KEY_FILE=<path to your service key>./run_bq.sh -m <sandbox|staging|production>

  1. With custom dates

KEY_FILE=<path to your service key>./run_bq.sh -m <sandbox|staging|production> -s <YYYY-MM-DD> -e <YYYY-MM-DD>

Bigtable pipeline

You can run the bigtable pipeline like so:

KEY_FILE=<path to your service key>./run_bt.sh -m <sandbox|staging|production>

Note that the pipelines do not exit. They start an http server that runs for prometheus metric collection. The pipelines will run, then shut down, and restart after 1 day (bq) and 3 days (bt). You can just exit those scripts with Ctrl + C in your shell.

2. Running in a docker container on your local machine

If you don't wish to setup any dependencies (or you want to test the container) for deployment purposes, you can build a docker container of the pipeline and run against it instead.

First, to build the container run:

docker build -t viz-pipeline .

Then, to run the container for either pipeline, call it like so:

docker run -it \
    -v <path to local service key folder>:/keys \
    -e KEY_FILE=/keys/<key file name>.json \
    -e API_MODE=<sandbox|staging|production> pipeline \
    ./run_{bq|bt}.sh -m <sandbox|staging|production>

For example, this will run the bigquery pipeline:

docker run -it \
     -v /dev/opensource/mlab/mlab-keys:/keys \
     -e KEY_FILE=/keys/sandbox.json \
     -e API_MODE=sandbox pipeline \
     ./run_bq.sh -m sandbox

In this example you should have a key file called /dev/opensource/mlab/mlab-keys/sandbox.json on your machine.

3. Running on a kubernetes cluster

In order to run on kubernetes you need to have it setup locally. You can do that by calling gcloud components install kubectl.

Setup cluster

  1. Setup a new cluster First, you need to setup a cluster. Make sure that you're running in the right project by calling gcloud config set <project name>, which could be mlab-sandbox, mlab-staging, or mlab-oti.

Create the cluster by hand. Make sure the name of the cluster is documented in the right /environments/ file under the K8_CLUSTER property.

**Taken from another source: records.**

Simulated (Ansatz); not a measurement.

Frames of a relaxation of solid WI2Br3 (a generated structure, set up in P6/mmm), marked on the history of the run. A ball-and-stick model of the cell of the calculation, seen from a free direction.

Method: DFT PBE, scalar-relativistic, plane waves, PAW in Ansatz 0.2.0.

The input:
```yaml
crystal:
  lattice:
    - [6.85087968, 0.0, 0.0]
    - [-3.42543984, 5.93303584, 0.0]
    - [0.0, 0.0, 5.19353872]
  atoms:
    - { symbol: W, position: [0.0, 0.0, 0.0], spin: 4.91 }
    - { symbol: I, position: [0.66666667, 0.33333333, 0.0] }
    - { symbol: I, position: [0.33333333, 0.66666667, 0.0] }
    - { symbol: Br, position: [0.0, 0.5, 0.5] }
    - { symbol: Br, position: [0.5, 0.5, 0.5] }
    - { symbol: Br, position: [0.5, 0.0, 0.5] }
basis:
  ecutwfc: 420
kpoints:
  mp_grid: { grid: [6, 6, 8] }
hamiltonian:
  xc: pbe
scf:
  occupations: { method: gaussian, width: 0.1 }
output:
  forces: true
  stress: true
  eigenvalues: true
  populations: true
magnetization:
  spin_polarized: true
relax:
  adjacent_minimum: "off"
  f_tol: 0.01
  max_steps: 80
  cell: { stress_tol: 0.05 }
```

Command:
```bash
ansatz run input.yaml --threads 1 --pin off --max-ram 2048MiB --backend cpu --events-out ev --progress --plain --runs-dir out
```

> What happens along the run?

Your cluster will need to have the following permissions:

Name Permissions
User info Disabled
Compute Engine Read Write
Storage Full
Task queue Enabled
BigQuery Enabled
Cloud SQL Disabled
Cloud Datastore Enabled
Stackdriver Logging API Write Only
Stackdriver Monitoring API Full
Cloud Platform Enabled
Bigtable Data Read Write
Bigtable Admin Full
Cloud Pub/Sub Enabled
Service Control Enabled
Service Management Read Write
Stackdriver Trace Write Only
Cloud Source Repositories Disabled
Cloud Debugger Disabled

Then, run the following script to setup your cluster:

KEY_FILE=<path to your key file>./setup_cluster.sh -m <sandbox|staging|production>

This script will setup an existing cluster by copying over the encrypted service key so it can be mounted as an key later, and setup the namespace for this cluter.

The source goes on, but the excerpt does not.